During testing, experts also noted the significantly faster production speed of tactile graphics when using the developed software compared to traditional manual methods. Moreover, the text-prompt-driven synthesis process was praised for its user-friendly approach, as it does not require operators to possess advanced expertise in tactile graphics production. This feature enables the creation of images with diverse content while maintaining ease of use.

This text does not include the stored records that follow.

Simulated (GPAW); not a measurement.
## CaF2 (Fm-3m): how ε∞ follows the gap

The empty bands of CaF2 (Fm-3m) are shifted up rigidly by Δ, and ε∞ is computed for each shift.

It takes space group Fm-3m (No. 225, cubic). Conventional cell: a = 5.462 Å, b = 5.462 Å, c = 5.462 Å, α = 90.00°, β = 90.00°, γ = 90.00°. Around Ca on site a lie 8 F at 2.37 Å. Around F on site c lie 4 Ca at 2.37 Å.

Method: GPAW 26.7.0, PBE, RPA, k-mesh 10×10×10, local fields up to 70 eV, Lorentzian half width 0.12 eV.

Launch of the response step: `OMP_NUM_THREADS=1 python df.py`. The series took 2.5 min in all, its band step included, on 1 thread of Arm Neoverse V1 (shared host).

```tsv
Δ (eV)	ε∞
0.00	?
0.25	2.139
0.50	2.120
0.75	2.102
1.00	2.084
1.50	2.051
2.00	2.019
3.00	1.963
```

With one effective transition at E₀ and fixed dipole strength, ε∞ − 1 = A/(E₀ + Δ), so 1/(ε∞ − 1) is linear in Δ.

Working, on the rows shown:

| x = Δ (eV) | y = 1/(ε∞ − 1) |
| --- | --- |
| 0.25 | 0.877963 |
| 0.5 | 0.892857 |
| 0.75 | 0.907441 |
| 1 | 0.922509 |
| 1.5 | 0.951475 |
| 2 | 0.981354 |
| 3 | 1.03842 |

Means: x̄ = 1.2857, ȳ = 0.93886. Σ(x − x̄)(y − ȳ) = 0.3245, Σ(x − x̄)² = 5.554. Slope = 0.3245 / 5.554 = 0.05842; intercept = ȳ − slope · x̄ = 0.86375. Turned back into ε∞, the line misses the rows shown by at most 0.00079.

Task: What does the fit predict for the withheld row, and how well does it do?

Furthermore, experts highlighted the software’s advantages over other automated systems for synthesizing tactile graphics. Unlike systems that rely on additional input data (e.g., programs that convert photos into tactile images), the developed software requires only a textual description, significantly simplifying the preparation of materials for production. This convenience, combined with its high efficiency, positions the software as a valuable tool for creating tactile graphics in various domains.
5.4. Quantitative Metrics
The evaluation results are shown in
Table 5. The CLIP score value, according to Formula (14), for the obtained model was equal to 23.7. At first glance, the result may seem bad; however, an explanation was found for this. The CLIP model used to calculate the CLIP Score was trained on a diverse range of image samples, including realistic and graphically complex images, as it was designed for general-purpose applications. However, it has been found that the CLIP model—at least in its publicly available versions—is not well-suited for calculating CLIP scores on simple, graphic images such as tactile graphics.
6. Discussion
The current training dataset consists of relatively simple images, such as animals, plants, and basic objects. However, one limitation of the model lies in its potential difficulty in scaling to more complex images, such as those with intricate details (e.g., architectural blueprints or detailed scientific diagrams). The model’s ability to capture fine-grained details is constrained by the size of its latent space and the number of hidden layers in the VQ-VAE architecture. Generating complex tactile graphics may require a more detailed representation, which could introduce inefficiencies or inaccuracies without modifications to the model architecture.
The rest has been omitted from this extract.